Arriving in Sapa we were dropped at out hotel and were able to immediately check in to our room, despite it being only 0900! Sapa is a hill town and lies at an altitude of 1600m in the shadow of Fansipan Mountain, the highest mountain in Vietnam at 3143m. The region is home to many different ethnic tribes and this can easily be seen as you wander around the town and see local people in the various traditional dress. After the buzz of the motorbikes in Hanoi, the quiet streets of Sapa were a welcome relief.

Our first stop was Sapa O’Chau, the only local tour company run by people from the H’mong tribe. Money raised by the company is used to fund a local school for H’mong children and for training new H’mong guides. With our time in Vietnam to date largely being spent in cities we were looking forward to getting out into the countryside for a walk or two. We settled on a walk to a viewpoint above town, called Heavens Gate, for tomorrow morning and then set off in search of lunch. We found a restaurant called Nature View and were able to sit by a window that offered stunning views out across the valley. After lunch we returned to our hotel and spent most of the afternoon catching up on the sleep we had missed on the train last night. We had beds on the train, but these were shorter than the ones on the trains we had taken up the coast. Consequently we both struggled to get much sleep. By 1700 we were feeling a bit more human and so went for a walk around town and found a small restaurant to have dinner.
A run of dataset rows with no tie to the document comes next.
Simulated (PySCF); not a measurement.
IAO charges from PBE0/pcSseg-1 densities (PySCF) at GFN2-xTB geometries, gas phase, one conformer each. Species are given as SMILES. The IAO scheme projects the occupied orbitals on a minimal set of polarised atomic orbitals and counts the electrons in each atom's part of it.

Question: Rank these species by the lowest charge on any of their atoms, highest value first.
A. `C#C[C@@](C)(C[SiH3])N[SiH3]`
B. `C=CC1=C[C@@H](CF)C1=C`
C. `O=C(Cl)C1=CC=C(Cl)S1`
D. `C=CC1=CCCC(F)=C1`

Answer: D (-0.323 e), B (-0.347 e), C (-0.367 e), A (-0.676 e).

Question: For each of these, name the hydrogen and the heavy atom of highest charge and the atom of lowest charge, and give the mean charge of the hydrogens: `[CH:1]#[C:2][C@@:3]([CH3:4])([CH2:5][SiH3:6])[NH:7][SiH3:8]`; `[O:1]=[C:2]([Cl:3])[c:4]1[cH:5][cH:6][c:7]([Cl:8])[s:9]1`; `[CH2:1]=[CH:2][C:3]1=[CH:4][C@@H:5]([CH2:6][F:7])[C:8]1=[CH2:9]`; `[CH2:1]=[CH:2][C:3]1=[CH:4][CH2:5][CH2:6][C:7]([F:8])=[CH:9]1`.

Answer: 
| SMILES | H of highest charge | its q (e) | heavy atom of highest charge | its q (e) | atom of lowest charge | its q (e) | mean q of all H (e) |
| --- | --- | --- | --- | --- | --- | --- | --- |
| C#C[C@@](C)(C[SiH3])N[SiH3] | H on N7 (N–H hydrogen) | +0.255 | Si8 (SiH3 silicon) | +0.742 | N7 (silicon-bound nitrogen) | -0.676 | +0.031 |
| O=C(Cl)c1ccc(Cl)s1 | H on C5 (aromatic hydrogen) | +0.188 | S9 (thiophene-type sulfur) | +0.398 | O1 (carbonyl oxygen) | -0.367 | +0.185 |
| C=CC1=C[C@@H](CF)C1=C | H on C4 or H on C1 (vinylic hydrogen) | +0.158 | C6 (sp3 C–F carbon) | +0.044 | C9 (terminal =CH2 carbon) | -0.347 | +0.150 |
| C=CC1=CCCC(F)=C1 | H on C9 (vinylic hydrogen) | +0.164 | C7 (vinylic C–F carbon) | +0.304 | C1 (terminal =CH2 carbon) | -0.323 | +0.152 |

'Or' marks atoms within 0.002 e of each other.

We had to be at Sapa O’chau by 0900 for our walk to the viewpoint, so it was another early start. Waking up was made easier for us, however, by the building work in the buildig next to our hotel starting at 0640 – it sounded as though they were drilling and banging on the wall behind our bed!

We were at the office just after 0830 and set off for our walk before 0900. We walked through the town and then up lots of stairs towards the viewpoint. On the way up we passed a garden containing models of the Chinese year symbols, with a couple of additional Disney models thrown in for fun, and a beautiful flower garden. We stopped at a cultural hall to watch a traditional dance show and then continued to climb to the viewpoint, learning about H’mong tradition from our guide as we walked. After squeezing through a narrow tunnel that only cane up to waist height, we were reached the top and were rewarded with amazing views over the city and into the valleys beyond. We were back at the Sapa O’Chau office by 1100, said goodbye to our guide, dropped some stuff back at the hotel and then headed to a cafe called Baguette et Chocolat for lunch. The food wasn’t amazing but we enjoyed sitting for a while and doing some planning for Thailand. From here we walked around town, popping into a number of different tour agencies, and looking at what other trekking trips were available. In the end we returned to Sapa O’Chau and booked a day trek for the following day along the Muong Hoa valley. The rest of the afternoon was spent back at the hotel – Lindsay writing her journal and me researching elephant organisations for northern Thailand. For dinner we headed to Nature Bar and Grill, where we sat next to a log fire drinking mulled wine – the first time we felt like we were in winter 2013!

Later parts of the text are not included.